Business undergraduates used to receive a handbook with a section devoted to business attire that split every category into men and women. Now, gender-related language is absent from that section.
Velma Arney, the senior director of BBA Career Services, said career services started removing the book’s “gendered language” in fall 2017 after LGBT and nonbinary students approached them. Arney said career services finished removing the language for this semester’s books and is open to further changes.
“We definitely recognized that we needed to make changes,” Arney said. “Students had been providing us with feedback, and we try as we see what’s happening in (the) industry and if we can make modifications.”

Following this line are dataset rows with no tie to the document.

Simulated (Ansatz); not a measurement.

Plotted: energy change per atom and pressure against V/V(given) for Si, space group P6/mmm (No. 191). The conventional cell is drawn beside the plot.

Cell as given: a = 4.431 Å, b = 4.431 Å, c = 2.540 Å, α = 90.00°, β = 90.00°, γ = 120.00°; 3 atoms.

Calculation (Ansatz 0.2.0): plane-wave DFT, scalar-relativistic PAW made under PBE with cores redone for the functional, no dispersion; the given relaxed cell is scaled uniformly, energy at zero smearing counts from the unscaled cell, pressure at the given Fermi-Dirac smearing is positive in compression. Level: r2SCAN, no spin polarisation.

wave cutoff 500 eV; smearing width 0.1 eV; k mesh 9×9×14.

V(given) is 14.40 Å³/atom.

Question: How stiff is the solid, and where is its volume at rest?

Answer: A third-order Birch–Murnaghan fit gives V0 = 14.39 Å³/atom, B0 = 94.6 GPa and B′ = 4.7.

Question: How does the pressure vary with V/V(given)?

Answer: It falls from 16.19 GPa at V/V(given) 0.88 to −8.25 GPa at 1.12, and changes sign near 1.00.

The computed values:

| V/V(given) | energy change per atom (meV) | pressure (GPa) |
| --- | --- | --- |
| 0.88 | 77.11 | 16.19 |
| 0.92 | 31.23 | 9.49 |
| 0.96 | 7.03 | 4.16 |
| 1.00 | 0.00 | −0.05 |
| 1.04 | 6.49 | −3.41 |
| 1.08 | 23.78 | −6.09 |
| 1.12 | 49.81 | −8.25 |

Claire Levinson, Gay Business Students Association president, said multiple members approached her during the group’s social earlier this semester about the handbook and asked her to contact career services.
“They brought up that concern of binary language in the handbook, saying we could easily make strides to improve this,” accounting junior Levinson said.
Levinson said association members received the handbook before its revisions in 2017. She said more changes could be made to the current handbook, such as adding more nonbinary stock photos to the attire section.
“At first, it basically said, ‘Men can wear this,’ ‘Women can wear this,’ and so on,” Levinson said. “It’s subjecting people to pick man versus woman when some are on a (gender) spectrum. It’s kind of like being excluded from the classroom. It’s like when someone uses the wrong pronouns. It makes you feel like you’re not the person you are.”
Levinson, a McCombs Student Diversity Committee member, said she contacted Leticia Acosta, director of BBA Diversity Inclusion and Outreach at McCombs, who shared the handbook’s progress with her.
Arney said she consults students through the McCombs Diversity Council whenever making the next semester’s handbook.
“As we are making changes, I like to run it by students,” Arney said. “We can’t give every page for feedback, but I work with the diversity council inclusion committee. That’s just where we’ve been able to connect with other people. It’s important for us to have that relationship with our students.”
Arney said she hosts a meeting with employers annually, and they said their industries have embraced different gender identities.
“We all identify in different ways, and that’s what we want to embrace,” Arney said. “In different ways, we feel comfortable. And that’s also what the industries — some more than others — are embracing. We want to send a message to the industries who are not, as well.”
Arney said she will continue to change the handbook as students bring up valid concerns to herself and coordinators like Acosta.
“We always want to support our students,” Acosta said. “Being (a mom), (I) want to make sure students feel like they can bring their whole selves to school. That’s what we try to build here on campus. All our students are different, and we want to celebrate them.”
Editor's Note: This article has been updated to correct the name of the McCombs Student Diversity Committee and quotes that were incorrectly attributed. The Texan regrets these errors.